Rei Kawakubo, the 73-year-old founder of Comme des Garçons, called her latest collection “18th-century punk,” but it was really about sex. Kawakubo’s show was positively the most erotic thing going in Paris, at least on the runways. Other designers yap about amour, and slip you another boyfriend jacket; Kawakubo gives you tongues and giant orifices lined in fuzz. And not rendered in some nice Frenchy fabric or Japanese high-tech wonder but, rather, in silk prints and jacquards reproduced in Lyon at Kawakubo’s request from the archives of that city’s famous mills.
“And fucking expensive,” Adrian Joffe, who is Kawakubo’s husband and business partner, said in a stage whisper backstage as a throng of admirers gathered around the designer. A few people, catching the drift of Joffe’s meaning, laughed. Lyon was, in a sense, the heart and soul of French couture, and expressions of this kind come at a price. Most of the fabrics featured lush, full-blown roses in deep pinks and reds, and some of the 17 garments in the show consisted of four or five different patterns, in pink as well as imperial blue and gold-flecked cream. Flowers are also a central motif of Dior, and Christian Dior looked to the 18th century for inspiration, as did two of his successors, John Galliano and Raf Simons. But Kawakubo’s show didn’t seem a bid for the currently vacant top post at Dior so much as a provocation. She doesn’t need the Dior job, but perhaps high fashion needs more reckless creativity.
After all, the subject of decadence is ripe for the picking — with billionaires flaunting their wealth and, at another extreme, social media encouraging a new type of libertine. What better way into that expression than through the 18th century?
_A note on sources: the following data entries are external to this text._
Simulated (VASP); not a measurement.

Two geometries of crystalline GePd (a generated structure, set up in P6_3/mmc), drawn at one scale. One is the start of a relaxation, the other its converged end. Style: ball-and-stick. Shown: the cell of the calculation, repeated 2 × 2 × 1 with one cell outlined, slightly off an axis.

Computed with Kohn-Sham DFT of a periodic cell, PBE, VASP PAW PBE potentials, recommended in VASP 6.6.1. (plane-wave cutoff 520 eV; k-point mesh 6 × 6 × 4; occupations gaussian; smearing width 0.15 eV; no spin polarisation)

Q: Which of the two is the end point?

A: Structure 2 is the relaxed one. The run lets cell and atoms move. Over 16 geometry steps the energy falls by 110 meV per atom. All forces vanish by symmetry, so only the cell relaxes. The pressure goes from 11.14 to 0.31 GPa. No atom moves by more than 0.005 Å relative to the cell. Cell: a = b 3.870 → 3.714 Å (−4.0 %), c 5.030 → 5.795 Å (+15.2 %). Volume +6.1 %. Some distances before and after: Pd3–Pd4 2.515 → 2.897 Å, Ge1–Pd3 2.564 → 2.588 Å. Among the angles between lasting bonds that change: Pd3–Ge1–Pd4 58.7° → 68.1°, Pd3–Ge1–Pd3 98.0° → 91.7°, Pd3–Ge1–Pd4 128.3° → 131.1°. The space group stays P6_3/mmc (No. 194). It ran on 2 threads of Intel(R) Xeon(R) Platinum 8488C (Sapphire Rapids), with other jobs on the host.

Nothing about Kawakubo’s designs is nostalgic or literal. It never is, although you’d have to be a dolt not to grasp that the dense cascade of pink flaps running from the shoulder of a garment down to the right ankle is an allusion to licking tongues. I lost count of the number of round entry points on the garments. Additionally, there were bondage straps, suggestions of corsets, and pieces of fabric cut in strips and assembled to evoke armor. The models, wearing slightly unspooled black periwigs, walked on a bare stage to “Dance of the Sugar Plum Fairy,” from The Nutcracker. But, for me, the most extraordinary pieces were those cut relatively close to the body and composed of elements of armor and, say, a corset or waistcoat, all in different silk patterns, and arranged in a kind of stack — or a monument to French extravagance that a punk queen had destroyed and reassembled in her fashion.
Earlier yesterday, Junya Watanabe sent out a lovely collection of garments made from clusters of geometric cutouts in black or neon-bright industrial neoprene. Watanabe has done a couple of shows in which he has transformed circles, hexagons, and other geometric structures in whole garments — loopy shrugs and cagelike tunics. But this collection had the added grace note of ballet: The models wore black leotards and leggings under their 3-D frills, as well as ballet flats; and everything maintained a graceful line, thanks in part to some pretty long skirts.